In many ways, Georgia O'Keeffe, who passed on earlier this month at the age of 98, was bigger than life. She was a strikingly beautiful woman of extraordinary character, and an artist of uncommon talent and sensibility. She was loved and admired as few creative figures have been in America; served as role model for hundreds of women painters and sculptors at a time when the art world was totally dominated by men; maintained a highly successful career for nearly 70 years; and fashioned some of the most lyrical and evocative images of nature produced in the United States during the 20th century. Above all, she was independent and original, willing only to do what she deemed worthy or appropriate, and ready to speak out whenever the occasion demanded it. Success came early, thanks to the efforts of photographer and art dealer Alfred Stieglitz, who exhibited her first important works, large charcoal abstractions that evoked the patterns and rhythms of natural forms, at his famous avant-garde gallery ``291'' in 1916. Fully aware of her special qualities, Stieglitz advised her to abandon the college teaching career she had begun, and to move to New York in order to concentrate exclusively on her painting. She agreed -- as she also did to his marriage proposal in 1924 -- and remained not only one of his gallery's star attractions, but his favorite model as well.

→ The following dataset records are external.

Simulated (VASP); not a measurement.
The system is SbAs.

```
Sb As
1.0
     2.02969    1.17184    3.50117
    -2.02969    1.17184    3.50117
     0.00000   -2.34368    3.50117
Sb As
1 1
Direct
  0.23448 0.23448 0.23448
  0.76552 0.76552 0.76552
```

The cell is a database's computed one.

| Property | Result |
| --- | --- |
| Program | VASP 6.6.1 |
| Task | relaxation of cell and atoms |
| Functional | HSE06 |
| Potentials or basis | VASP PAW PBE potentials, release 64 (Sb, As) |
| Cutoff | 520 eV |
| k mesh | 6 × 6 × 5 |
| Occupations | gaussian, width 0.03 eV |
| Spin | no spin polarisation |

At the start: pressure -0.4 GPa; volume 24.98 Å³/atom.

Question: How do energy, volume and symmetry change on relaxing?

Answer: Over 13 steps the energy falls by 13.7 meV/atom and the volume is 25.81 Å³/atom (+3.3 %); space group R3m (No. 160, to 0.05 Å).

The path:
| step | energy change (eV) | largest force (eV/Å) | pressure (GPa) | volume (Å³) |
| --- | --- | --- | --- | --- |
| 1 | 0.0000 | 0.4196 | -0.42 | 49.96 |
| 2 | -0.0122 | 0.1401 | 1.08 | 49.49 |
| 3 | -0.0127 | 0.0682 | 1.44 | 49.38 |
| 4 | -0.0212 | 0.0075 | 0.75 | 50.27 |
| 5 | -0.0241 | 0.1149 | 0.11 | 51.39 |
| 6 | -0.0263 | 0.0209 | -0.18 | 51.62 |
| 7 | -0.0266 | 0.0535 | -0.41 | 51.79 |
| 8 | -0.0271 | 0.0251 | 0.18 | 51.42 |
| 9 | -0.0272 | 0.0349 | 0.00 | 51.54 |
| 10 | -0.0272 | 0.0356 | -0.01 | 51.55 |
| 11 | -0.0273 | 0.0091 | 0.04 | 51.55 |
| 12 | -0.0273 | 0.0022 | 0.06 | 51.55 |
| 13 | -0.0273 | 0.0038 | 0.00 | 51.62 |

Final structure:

Although she quickly became a member of America's small, inner circle of avant-garde modernists, she had few stylistic affinities with Marsden Hartley, John Marin, Charles Demuth, or Arthur Dove. Where they generally kept one eye cocked on what was happening in Europe, O'Keeffe had hers firmly set on the shapes and patterns of what she saw in the cities and rural communities of, first New York, and then New Mexico. It wasn't long before her name became identified with handsome and startlingly novel paintings of stylized skyscrapers, oversized plant forms, stark white animal skulls played against brilliant blue skies, softly voluptuous hills and valleys, and dramatically simplified adobe buildings set within the deserts and before the mountains of the Southwest.
Her formal approach was cool and streamlined, and depended to a large extent on the dramatic interplay of simple, frequently bulky silhouettes and a few subtly reiterated curves. Her color could be as precisely calculated and blatant as that of a travel poster or calendar illustration, or as delicate and warm as that of an autumn leaf. She did wonderful things with solid, coal-like blacks, with greens that were freshly and gloriously green and not merely tinted that color, and with tiny touches of red, yellow, or purple used as accents to give life to images that otherwise were largely monochromatic or somewhat bleak.
She had a special knack for turning her viewers' perceptions inside-out. Monumental ``abstractions'' and complex ``landscapes'' became, upon closer inspection, the inner workings of tiny plants or flowers, the delicate veinings of leaves, or the ragged striations of rocks. Small, ordinary objects became gigantic forms, dwarfing entire mountain ranges and endless desert vistas, and acquiring in the process, something of the look and aura of sacred icons. And indeed, that was as good a way as any to describe some of her canvases, for one could not help noting how reverential or celebratory so many of them were, nor how quietly respectful of nature's wonders a few of her finest pictures caused one to feel.
O'Keeffe's involvement with nature became even more pronounced after her move to New Mexico in 1949. Although physically isolated from the art world in her adobe home in Abiquiu, she continued to work as steadily as ever and to exhibit with increasing success -- if not always to critical acclaim -- throughout the United States. Artistic fashions came and went with bewildering frequency, but she remained unerringly true to her nature-oriented vision and to her painterly methods of making what she saw and loved visible to others.
Her large retrospective at the Whitney Museum in 1970, when she was 83 years old, revived critical interest in her work and overwhelmingly verified her credentials as the ``grand old lady'' of American art. Honors came from every direction, from museums and academic institutions and, in 1977, from the nation in the form of the Medal of Freedom.
All this did not deter her from her work, however. She continued to paint, to see visitors -- many of whom viewed their trip to Abiquiu as a form of pilgrimage -- and to serve as a major source of inspiration for younger women eager to compete equally as artists with men. She was so loved and admired, in fact, that it became increasingly difficult to write critically -- or even objectively -- about her art without being accused of gross insensitivity or worse. All this was a great pity, of course, for her work could -- and can -- stand on its own without reference to her sex.
If some critics, including myself, felt she was less than great as a painter, it was not without a very real respect for her greatness as a deeply committed, creative human being and for her genuine accomplishments as an artist. She was very special, and I know of no one who thinks otherwise.